The scenario is as follows:
Three SMSF’s have purchased equal number of units (330K each) in a Unit Trust to buy two blocks of industrial land Total area is 3000 sq mt and total cost $960,000 (STAMP DUTY PAID BY UNIT TRUST).
Unit Trust has applied for the Council Plan and permit approval to build three Warehouses of equal size on the block of 1000 sq mt each. The intention is to sub-divide and allot one warehouse to each SMSF.
In our understanding it is an Unrelated Unit Trust and can borrow money for the construction of Warehouses which will cost approximately $2.1 million. Unit Trust borrowed money $750K from related parties say three private companies each of which belongs to the Directors of the respective SMSF entities.
Once the construction is completed and sub-division is approved, the intention is to transfer the properties to each SMSF.
Hence the SMSF will enter into LRBA with their respective related parities which have an outstanding loan to Unit Trust.
The properties from Unit Trust will be transferred at Market Value to the Holding/Custodian Trustee for the benefit of SMSF to satisfy the conditions of LRBA.

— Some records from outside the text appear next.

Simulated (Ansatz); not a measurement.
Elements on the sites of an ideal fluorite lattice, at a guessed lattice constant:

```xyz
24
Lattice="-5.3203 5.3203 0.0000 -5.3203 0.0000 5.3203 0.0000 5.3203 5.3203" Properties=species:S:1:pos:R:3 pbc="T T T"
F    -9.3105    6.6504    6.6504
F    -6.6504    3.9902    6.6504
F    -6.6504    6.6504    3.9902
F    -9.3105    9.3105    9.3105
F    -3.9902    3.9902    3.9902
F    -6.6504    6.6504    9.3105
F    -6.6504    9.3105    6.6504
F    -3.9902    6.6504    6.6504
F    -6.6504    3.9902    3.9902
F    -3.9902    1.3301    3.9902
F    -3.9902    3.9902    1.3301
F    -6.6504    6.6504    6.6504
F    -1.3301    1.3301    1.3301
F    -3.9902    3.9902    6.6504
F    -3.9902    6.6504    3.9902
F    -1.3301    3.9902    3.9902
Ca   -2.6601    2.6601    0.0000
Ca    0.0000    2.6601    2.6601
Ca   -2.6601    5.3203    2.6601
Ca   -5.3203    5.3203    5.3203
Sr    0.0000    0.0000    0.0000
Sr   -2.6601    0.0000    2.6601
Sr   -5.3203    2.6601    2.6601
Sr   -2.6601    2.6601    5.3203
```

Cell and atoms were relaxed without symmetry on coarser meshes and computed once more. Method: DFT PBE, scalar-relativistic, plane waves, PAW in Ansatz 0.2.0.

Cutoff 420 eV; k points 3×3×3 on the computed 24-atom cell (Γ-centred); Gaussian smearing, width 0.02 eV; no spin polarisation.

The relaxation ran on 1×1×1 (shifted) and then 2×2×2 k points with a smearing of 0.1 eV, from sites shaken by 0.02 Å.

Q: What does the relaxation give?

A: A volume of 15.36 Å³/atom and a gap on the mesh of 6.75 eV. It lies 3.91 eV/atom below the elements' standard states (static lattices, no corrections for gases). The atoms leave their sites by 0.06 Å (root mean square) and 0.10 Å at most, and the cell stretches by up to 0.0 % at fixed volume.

We need following advice in relation to above scenario:
- Whether Unit Trust can borrow money to build the warehouses?
- Is there any issues to transfer the properties to SMSF using related party LRBA?
- What will be the stamp duty consequences? Is there any exemption for transfer of property from Unit Trust to Custodian Trustee?
- What will be the CGT consequences?
- Any other areas of concern?
As we have already transferred the properties from Unit Trust and paid the stamp duty because it was denied by the SRO VIC, we are planning to lodge an objection.
Regards,
Hi
My view is that this type of query is outside the scope of the audit forum. Given the number of issues involved you should get specialised legal or professional advice. I note that stamp duty is a state based tax so this will need to be considered as well.